My dad used to tell me not to expect college classes to be as easy as my high school classes had been. He wasn’t trying to be discouraging; he merely wanted to prepare me - something he had tried to do my entire life. And I’m not saying the classes aren’t challenging, but they’re hardly what make college what it is. Adjusting to new people and a new life is.
School is nothing new, we’ve all been sitting in classes and studying all night for tests for years now. Meeting teachers and the classic icebreakers we do in class is not news. However, college is a whole new ball game when it comes to what you do outside of class. For one, I have so much more free time than I thought possible, certainly way more than I did in high school. But, I don’t have the same friends to hang out with. I have all this time and a whole new group of ways to possibly fill it with. It is in this time that I began to figure out who I was.
It gave me time to figure out new passions and to pursue new things, but it also gave almost too much time to think. It made me realize that school is not the center of life or the most important part. There are so many things to do and see, so many ways to explore that I would’ve never thought of in high school. Sure, I’m paying money to get an education, but the moments that are making that money worth don’t always happen in the classroom.

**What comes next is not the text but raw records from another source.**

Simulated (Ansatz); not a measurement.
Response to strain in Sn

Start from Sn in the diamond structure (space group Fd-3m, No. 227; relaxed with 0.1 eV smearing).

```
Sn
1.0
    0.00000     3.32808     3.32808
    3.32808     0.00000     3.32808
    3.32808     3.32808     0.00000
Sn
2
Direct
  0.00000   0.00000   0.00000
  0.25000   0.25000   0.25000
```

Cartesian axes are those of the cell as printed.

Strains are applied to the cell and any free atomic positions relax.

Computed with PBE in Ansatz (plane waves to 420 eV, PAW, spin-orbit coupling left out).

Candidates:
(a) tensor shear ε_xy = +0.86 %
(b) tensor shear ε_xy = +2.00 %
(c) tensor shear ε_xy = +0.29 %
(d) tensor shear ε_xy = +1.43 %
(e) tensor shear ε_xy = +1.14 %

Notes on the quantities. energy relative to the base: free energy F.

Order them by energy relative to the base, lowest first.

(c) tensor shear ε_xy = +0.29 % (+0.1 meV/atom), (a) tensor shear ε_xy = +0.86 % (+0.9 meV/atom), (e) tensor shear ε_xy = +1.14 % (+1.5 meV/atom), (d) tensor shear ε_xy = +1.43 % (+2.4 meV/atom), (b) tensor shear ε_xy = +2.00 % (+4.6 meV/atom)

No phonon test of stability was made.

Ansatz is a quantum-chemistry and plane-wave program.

The social scene in college is also incredibly different from high school. When you’re in high school you get to separate personal life and school life to a certain degree. You could go to class and then come home and be surrounded by family and distance yourself from the day-to-day life of loud teenagers. But, the uncomfortable or great part of college, depending on whom you’re talking to perhaps, is that your home and your school are one and the same. Life becomes an amalgamation of learning, friendship, romance, extracurricular and home. It’s not impossible to adjust; it just takes more time for some people. If I were to give advice to my friends still in high school, I would tell them not to worry about college, the way so many do. They’ll be fine with the academics. They’ll pass Sociology 101 the same way they passed AP Chemistry. I’d tell them to start thinking about what it is they really want to do. I’d ask them on how they plan to come to terms with humanity outside of the books.